Khaled Hussein: From Rubble to Art

From Gaza’s ruins, clay shaped by war becomes a voice of resilience — turning devastation into strength.
Untold Palestine
October 20, 2025
Gaza, Palestine
Story by:
Salama Nabil Younis

In the heart of war’s destruction, Khaled Hussein gathered clay from the craters left by missile strikes, and transformed it into living sculptures.
He once said, “These sculptures are born from the mud of devastation, yet they carry the faces of Gazans who stand firm in the face of death.”

Shaping silence into faces that speak

Khaled, a fine artist from Rafah, lost his home and everything he created during the war.
He had moved his artworks to a relative’s house, believing they would be safe there ,but that home was bombed too.
With every loss, his determination grew stronger: to turn destruction into art, and loss into a message.

From the ashes, he gathers beginnings

Since childhood, Khaled has seen art as a way to express his opinions and convey the pain of his besieged city.
He graduated from Al-Aqsa University in 1999, got married, and built a family.

Every fragment holds a story


Daily life kept him away from sculpting for many years, but when he returned to it in 2015, it felt, as he described,  “like coming back to myself.”

Khaled co-founded a gallery project with a group of artists from Gaza and organized several exhibitions, one of them, “I Miss You So Much” in 2021, featured seven clay sculptures molded by his hands.
Each piece told the story of young men who had lost their limbs during the Great March of Return (2018–2020).

A face emerges — fragile, defiant

But after the most recent war, everything changed.
His home was demolished, and his works were gone.
So Khaled began again, but in a different way.

Hope takes flight

He started destroying his own sculptures intentionally after completing them, seeing in that act a form of art in itself, a symbol of human fragility and the absurdity of war.
Sometimes he lets them fall to the ground; other times, he throws them into the sea.

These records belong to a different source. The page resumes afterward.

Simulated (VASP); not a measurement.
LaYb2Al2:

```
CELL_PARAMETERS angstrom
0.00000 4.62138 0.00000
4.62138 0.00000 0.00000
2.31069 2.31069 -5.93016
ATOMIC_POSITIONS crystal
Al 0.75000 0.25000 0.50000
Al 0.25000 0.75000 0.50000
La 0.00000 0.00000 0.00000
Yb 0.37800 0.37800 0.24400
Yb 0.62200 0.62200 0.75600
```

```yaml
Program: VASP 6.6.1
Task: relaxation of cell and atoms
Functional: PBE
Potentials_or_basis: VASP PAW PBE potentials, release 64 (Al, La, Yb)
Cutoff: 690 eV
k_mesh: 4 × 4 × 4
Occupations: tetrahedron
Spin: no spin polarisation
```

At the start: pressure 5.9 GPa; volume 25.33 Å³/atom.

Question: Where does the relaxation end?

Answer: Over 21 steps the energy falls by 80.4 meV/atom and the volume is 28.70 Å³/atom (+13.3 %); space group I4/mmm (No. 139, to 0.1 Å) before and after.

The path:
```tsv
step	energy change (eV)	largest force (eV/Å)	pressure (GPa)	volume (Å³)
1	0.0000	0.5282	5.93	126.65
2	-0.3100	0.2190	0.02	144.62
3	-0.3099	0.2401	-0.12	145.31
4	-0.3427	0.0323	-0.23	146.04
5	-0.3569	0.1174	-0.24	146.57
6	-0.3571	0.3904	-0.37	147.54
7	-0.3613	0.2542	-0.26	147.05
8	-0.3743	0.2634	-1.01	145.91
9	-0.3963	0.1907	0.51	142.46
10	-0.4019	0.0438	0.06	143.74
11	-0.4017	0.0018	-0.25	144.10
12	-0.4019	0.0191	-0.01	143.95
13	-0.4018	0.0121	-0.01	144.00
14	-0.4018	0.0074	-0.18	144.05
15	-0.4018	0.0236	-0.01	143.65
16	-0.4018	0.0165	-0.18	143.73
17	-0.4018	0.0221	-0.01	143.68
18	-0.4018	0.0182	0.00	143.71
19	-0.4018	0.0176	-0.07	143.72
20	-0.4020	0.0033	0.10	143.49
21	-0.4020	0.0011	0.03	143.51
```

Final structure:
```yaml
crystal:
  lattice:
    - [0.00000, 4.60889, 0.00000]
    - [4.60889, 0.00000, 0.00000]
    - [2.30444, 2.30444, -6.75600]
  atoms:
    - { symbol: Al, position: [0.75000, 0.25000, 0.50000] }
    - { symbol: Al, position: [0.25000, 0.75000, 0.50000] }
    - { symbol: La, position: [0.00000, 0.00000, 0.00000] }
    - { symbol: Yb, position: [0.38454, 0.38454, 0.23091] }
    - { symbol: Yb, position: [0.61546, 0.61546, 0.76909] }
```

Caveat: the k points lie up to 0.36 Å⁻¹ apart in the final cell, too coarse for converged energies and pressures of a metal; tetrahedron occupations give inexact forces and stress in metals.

Innocence survives the ruins

In his latest project, Faces,” Khaled sculpted portraits of displaced people using earth mixed with the debris of missiles.
Exhausted faces ,sad yet proud , silently proclaim:

Art remembers what the world forgets

“We are here… despite everything.”

For Khaled, art is no longer entertainment; It is a language of resilience, preserving the memory of both people and place.